The pitch at the Rajasekhar Reddy Stadium in Visakhapatnam offered the bowlers some help, batsmen some challenge and fans their money’s worth. Australia’s resilient tail-enders ensured their team would sneak home by three wickets in a low-scoring Twenty20 game with Pat Cummins and Jhye Richardson playing smart cricket to score 14 runs off the final over of the match bowled by Umesh Yadav.
It was not the typical flat deck on which the bowlers’ have their teeth drawn. It was the sort on which batsmen who got their eye in needed to tell themselves to not throw their wickets away and be careful with shot selection. And each time that happened in either innings, the fortunes of the game fluttered like flags in the strong coastal wind that blew in from the Bay of Bengal.
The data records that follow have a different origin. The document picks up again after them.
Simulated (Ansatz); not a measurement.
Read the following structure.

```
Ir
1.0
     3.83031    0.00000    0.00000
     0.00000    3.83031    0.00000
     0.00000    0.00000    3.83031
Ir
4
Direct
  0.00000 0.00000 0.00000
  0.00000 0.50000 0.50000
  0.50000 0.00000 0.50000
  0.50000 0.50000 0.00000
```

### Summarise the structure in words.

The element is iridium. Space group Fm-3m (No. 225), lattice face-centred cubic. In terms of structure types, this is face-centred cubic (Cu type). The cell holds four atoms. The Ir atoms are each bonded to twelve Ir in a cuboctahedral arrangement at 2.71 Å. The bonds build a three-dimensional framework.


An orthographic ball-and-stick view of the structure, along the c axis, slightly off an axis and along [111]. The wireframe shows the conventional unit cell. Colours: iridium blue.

India’s lower-half lacked a gameplan based on running singles and twos while Australia’s tail managed to see the side home with hard work between the wickets after well-set batsmen Glenn Maxwell and D’Arcy Short fell within two overs of one another. Half-centurion Maxwell was out to an ambitious shot against leg spinner Yuzvendra Chahal and Short, run out, to a mix-up with Peter Handscomb.
The problem of set batsmen’s dismissal sparking a change in luck started with skipper Virat Kohli being deceived to taking the aerial route against Adam Zampa. After having made 24 in a 55-run stand with Rahul, he was determined to establish his authority over the leg-spinner and was done in by a ball that drifted a shade outside the leg-stump and forced a stroke that lacked control.
Rahul’s half-century was made with some clean stroke-play against the new ball and was the only real positive when India batted. He would have been relieved that he got to the milestone on Sunday. In 28 previous international innings across the three formats, he had managed to get a fifty-plus score just twice.
Yet, just when he was exorcising the devils of a forgettable season, Rahul froze in his track as he saw Jason Behrendorff fling himself to his left at point and stop a powerful square drive by Rishabh Pant. It meant that the Delhi batsman had to turn back and make a futile bid to return to safety. Behrendorff’s quick flick to the wicket-keeper caught Pant way out of the crease.
The situation needed Rahul to buckle down to batting through the Indian innings, more so since Mahendra Singh Dhoni’s batting is now apparently on the decline and it was not going to be easy for anyone to walk in and dominate the Australian attack. Had he done that, Rahul would have seen India secure a larger total than the 126 it managed.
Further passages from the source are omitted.